In its essence, Israel is the West—a culmination of its successes and a symbol of its failures, a reminder of a millennia-old madness, anti-Semitism, and the failure of the Enlightenment. Criticism of Israel is very often a reflection of the bad faith of a Western intelligentsia and political class uncomfortable with its history and unsure of its moral bearings. That Europeans frequently hold negative attitudes toward Israel while the vast majority of Americans are favorable to it can be explained in part by how each society came out of World War II.

Europe’s war, and the mass slaughter of its Jews, revealed that the continent’s great cathedrals were built upon a bedrock of pagan barbarism celebrated in different ways by Hitler, Mussolini, and Stalin. It was left to the United States to pick up the banner of Western civilization and lead the West to victory during the Cold War after the Europeans had trashed it.

Unlike their European cousins, contemporary Americans still read the Bible and understand that the Jewish nation is a historical reality connected to a living narrative that shapes the present in a constructive and desirable way. Americans abandoned replacement theology (or the notion that Jesus’ resurrection superseded God’s covenant with the Jews) after the Holocaust in order to embrace their elder brothers—as did Pope John Paul II, who lent his moral authority to President Ronald Reagan’s conviction that America’s victory in the Cold War was a historical necessity.

That is to say, pro-Israel Americans have also tended to misunderstand Israel’s place in the world. Yes, the point of Jewish self-determination is that the Jews can protect themselves. Yet the West needs Israel to succeed, because its success is a marker of our ability and determination to defend our values and our interests, in the Middle East and elsewhere.

And the truth is that Israel has been doing a remarkably good job of it, especially in the past 20 years. Israel is an IT powerhouse with more companies listed on the NASDAQ stock exchange than any other country except the United States, and its scientists have produced more tech patents than all of Asia. Last year Israel ranked 17th out of 58 of the world’s most economically developed nations, while the country’s economy was rated the most durable in the face of crises and rated first in investments in research and development centers. The Bank of Israel was ranked first among central banks for its efficient functioning.

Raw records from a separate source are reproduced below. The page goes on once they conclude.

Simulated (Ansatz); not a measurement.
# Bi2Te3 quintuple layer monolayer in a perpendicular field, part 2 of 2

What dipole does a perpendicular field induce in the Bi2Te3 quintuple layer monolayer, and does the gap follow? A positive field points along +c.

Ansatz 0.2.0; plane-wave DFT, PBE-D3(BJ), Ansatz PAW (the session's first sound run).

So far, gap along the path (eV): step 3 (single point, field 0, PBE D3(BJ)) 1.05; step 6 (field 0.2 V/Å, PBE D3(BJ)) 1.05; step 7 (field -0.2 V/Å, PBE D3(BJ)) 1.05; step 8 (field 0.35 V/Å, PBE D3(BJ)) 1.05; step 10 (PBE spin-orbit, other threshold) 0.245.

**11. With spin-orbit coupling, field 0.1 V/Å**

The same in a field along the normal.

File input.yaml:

Contrasting Israel’s performance with that of its neighbors, most of whom still abide by the half-century-long Arab boycott of the Jewish state, throws Israel’s achievements into even sharper relief. Consider Egypt, with a literacy rate anywhere between 50 to 70 percent, and considerably lower among women. The country’s unemployment rate is believed to be twice the official level of 10 percent, and 40 percent of the population lives on less than two dollars a day. While the Syrian regime proudly supports the resistance, thousands of its own people are suffering with a drought in the eastern part of the country that has ravaged crops and livestock. Iran’s nuclear program and full-throated opposition to the United States and the Zionist entity may make it the envy of some fans of resistance in the region, but the fact is that an Iranian bomb is the Hail Mary pass of a dying society where there’s been no economic development for 30 years.

If you follow these two trend lines, it is easy to project what the fate of these two different civilizations is likely to be. Israel will enjoy the ups and navigate the downs of the global economy and, if the last two years are any indication, will weather those setbacks better than most. For the Arabs things are only going to get worse.

The college graduates who took to the streets in Cairo to protest their lack of opportunity are going to have to keep coming back because the problem was not simply the corruption of the Mubarak regime. Rather, the issue is that the Egyptian people themselves are deluded if they think bogus business degrees are going to earn them a place in a globalized economy. By and large, the Arabs are simply not prepared to compete with the rest of the world. When the oil runs out, it will crush not only the energy-exporting nations but all of the Arab countries whose economies, like Egypt’s, depend heavily on guest-worker receipts from the Arab Gulf states. As such, every weapon purchased by an Arab regime is effectively a down payment on a forthcoming Mad Max vision of the Middle East—including a series of civil wars like the one now under way in Libya.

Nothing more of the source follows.